Chainsaws - Not Just For Loggers Anymore (Part 1)

Saturday, January 23, 2016

(Part 1 of a 2-Part Article)

Once you decide to buy a home in the country, you will be amazed at the number of tools you need to keep the place well-maintained. (We’re assuming, like us, you prefer to do a lot of the work yourself – otherwise your landscape crew already has a good handle on this information.)  Besides the ubiquitous garden tractor seen on many properties, another invaluable tool is a chainsaw. Since moving to the Pacific Northwest, I have always owned a chainsaws – I’ve had several over the years for different properties and uses.

If you heat with wood, or just live in an area with lots of trees, you will quickly appreciate the variety of jobs you can accomplish with a good chainsaw.  Besides cutting firewood, they also come in handy for salvaging fallen trees, pruning dead limbs, or eliminating intrusive brush.

Buying one can be a daunting task for a first-timer because there are many decisions and options to consider. But with a little research, you can find the right tool for the job. We strongly encourage you to go to your local power tool shop or vendor. You might get a slightly better price at a big-box store, but the experience, guidance, and maintenance you will receive from a small town shop are invaluable. Plus, you can learn a lot just by talking to the proprietor and asking questions. I always stop by Camas Power Equipment for service and to buy supplies.

Chainsaws come in two basic fuel-types: electric and gas.
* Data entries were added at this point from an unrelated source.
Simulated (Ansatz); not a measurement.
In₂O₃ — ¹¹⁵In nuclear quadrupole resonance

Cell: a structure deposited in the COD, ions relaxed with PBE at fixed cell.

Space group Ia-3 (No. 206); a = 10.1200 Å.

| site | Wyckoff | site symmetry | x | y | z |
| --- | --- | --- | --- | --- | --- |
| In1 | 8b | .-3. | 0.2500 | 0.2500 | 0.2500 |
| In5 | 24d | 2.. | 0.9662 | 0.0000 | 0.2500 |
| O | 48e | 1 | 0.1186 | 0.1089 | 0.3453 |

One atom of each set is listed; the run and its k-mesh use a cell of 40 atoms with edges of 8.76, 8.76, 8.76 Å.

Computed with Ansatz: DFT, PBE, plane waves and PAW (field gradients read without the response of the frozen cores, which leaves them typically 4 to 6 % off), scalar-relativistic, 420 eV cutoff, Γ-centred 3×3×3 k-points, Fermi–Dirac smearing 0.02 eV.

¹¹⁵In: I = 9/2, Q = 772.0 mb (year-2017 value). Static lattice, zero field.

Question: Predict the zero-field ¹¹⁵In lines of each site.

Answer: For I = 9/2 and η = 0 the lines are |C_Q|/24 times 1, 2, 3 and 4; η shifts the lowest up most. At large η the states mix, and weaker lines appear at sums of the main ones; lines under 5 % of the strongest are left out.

Unless you are trimming small branches in the immediate vicinity of the house, you won’t have as much use for the plug-in variety.  There are battery-operated models, but those will have limited power and can cost as much as a gas-powered.  An electric saw might be a good backup option when you want to cut smaller items. The advantages of a gas-powered saw include portability, power, speed and efficiency of cutting. The disadvantages include weight, maintenance, and safety – issues you can deal with as you become more proficient.